Poltergeists, Paella and Poppycock
If you are an ex-Real Madrid player and also happen to have popped your clogs, then you're rarely allowed to rest in peace.
Indeed, if you are a chilly gust of wind away from passing on to the other side like Alfredo di Stefano, then you are definitely not allowed to rest in peace, such are the commitments you are forced to undertake.
Whenever Real Madrid are in a bit of a hole they always invoke the spirit of Juanito to dig themselves out of it. Juanito was a former player who was a bit of a comeback-king, by all accounts, but was killed in a car crash in 1992.
But over the past few years, the club and Madrid press have called on him for help, so many times, there is a very real possibility of him becoming a peed-off poltergeist and sucking some of those sitting in the corporate boxes through their television sets. And that would be no bad thing.
The latest appeal for the former player's help comes ahead of Real Madrid's Champions League clash with Roma - a tie they are 2-1 down in with a fifty-fifty chance of being knocked out in the last sixteen, yet again.
But all this hullabaloo is of little interest to AS who are still raging against the Schuster machine because of last Saturday's snubbing of the press.
"He disrespected a group of journalists, a city and the history of Madrid", complained the paper's hysterical editor, Alfredo Relaño.
First off, there's nothing wrong with disrespecting journalists. Especially the one working for his paper who asked Gabriel Heinze, "do you have to have a cold head or a hot heart?" to play Roma.
In other Champions League news, Sevilla came a cropper against Fenerbahce with Manolo Jiménez lamenting his side's "growing psychosis about set pieces that is costing us a lot".
Frank Rijkaard will be spending Wednesday morning in his office, waiting for the gentle knock on the door and the humble apologies of long list of hacks who criticised him for resting Leo Messi, on Saturday, because of a risk of a muscle strain.

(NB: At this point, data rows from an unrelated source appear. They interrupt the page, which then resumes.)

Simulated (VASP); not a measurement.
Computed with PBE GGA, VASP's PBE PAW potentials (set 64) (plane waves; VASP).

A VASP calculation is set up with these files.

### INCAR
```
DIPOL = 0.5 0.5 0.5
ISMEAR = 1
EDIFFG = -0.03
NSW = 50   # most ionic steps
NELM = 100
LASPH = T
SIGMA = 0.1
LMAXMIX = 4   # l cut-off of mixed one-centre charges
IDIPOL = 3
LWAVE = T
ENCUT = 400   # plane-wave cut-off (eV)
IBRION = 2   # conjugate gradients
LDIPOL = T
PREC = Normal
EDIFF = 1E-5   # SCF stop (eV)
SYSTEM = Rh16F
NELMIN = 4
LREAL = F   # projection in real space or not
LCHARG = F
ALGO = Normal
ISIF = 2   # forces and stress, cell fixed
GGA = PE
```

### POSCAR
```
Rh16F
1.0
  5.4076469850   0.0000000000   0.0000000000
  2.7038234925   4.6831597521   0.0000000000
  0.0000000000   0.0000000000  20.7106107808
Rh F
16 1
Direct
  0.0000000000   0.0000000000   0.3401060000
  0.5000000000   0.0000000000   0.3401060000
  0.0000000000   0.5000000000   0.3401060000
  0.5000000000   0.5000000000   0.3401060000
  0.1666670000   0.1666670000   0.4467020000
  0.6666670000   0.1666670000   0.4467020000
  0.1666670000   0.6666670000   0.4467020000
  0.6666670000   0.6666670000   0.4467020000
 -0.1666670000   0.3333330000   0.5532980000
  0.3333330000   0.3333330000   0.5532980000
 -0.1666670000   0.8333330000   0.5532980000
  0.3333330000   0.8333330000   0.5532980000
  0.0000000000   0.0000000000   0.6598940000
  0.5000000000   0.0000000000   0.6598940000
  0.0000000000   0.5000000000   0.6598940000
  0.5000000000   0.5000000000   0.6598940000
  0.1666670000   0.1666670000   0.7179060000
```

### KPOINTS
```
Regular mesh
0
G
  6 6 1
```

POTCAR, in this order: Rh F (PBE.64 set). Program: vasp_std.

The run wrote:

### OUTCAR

As it turns out Frankie was quite right to suspect that not everything was right with Leo's legs as he broke down in the first half of Barcelona's 1-0 win over Celtic and left the pitch having a bit of a blub.
As the Spanish general election is just around the corner, all and sundry are trying to make political hay while the sun is still shining.
One electoral candidate in Cataluyna had a dig at the Barcelona city authorities for entertaining the 20,000 odd visiting Celtic fans by cooking up giant paellas and giving them places where they could sit in the sun, drink beer and urinate in proper facilities to their hearts content. Or "act as a tour operator to Scottish hooligans...and facilitate the consumption of alcohol", according to Jordi Hereu.
Sadly this is just a continuation of the infantile level of debate in the current campaign - a level set by the two big party leaders who sat face to face to each other, on Monday, for the second television debate where they continued to call each other liars, make up statistics and point at graphs as if they were flogging Cilit Bang. (La Liga Loca takes a deep breath).
The Swiss based statistical group, IFHSS, has released the latest figures on who are the top dogs of world football. They place Atlético Madrid in 15th, Inter in 8th, Sevilla 3rd and Real Madrid in 29th, behind Rangers and Everton.
Atlético Madrid's Simao clearly hasn't been studying the league table that hard as he looks ahead to their next game against Zaragoza. "They have a good side and it will be a tough match", he opined. No they don't and no it won't.
Speaking of Zaragoza, their fourth manager of the season, Manolo Villanova, gingerly plumped his behind on the Romareda ejector seat, on Tuesday, and confirmed that, "I have complete confidence that we'll get out of this because of the abilities of the players and the passion I have". Which is good to know.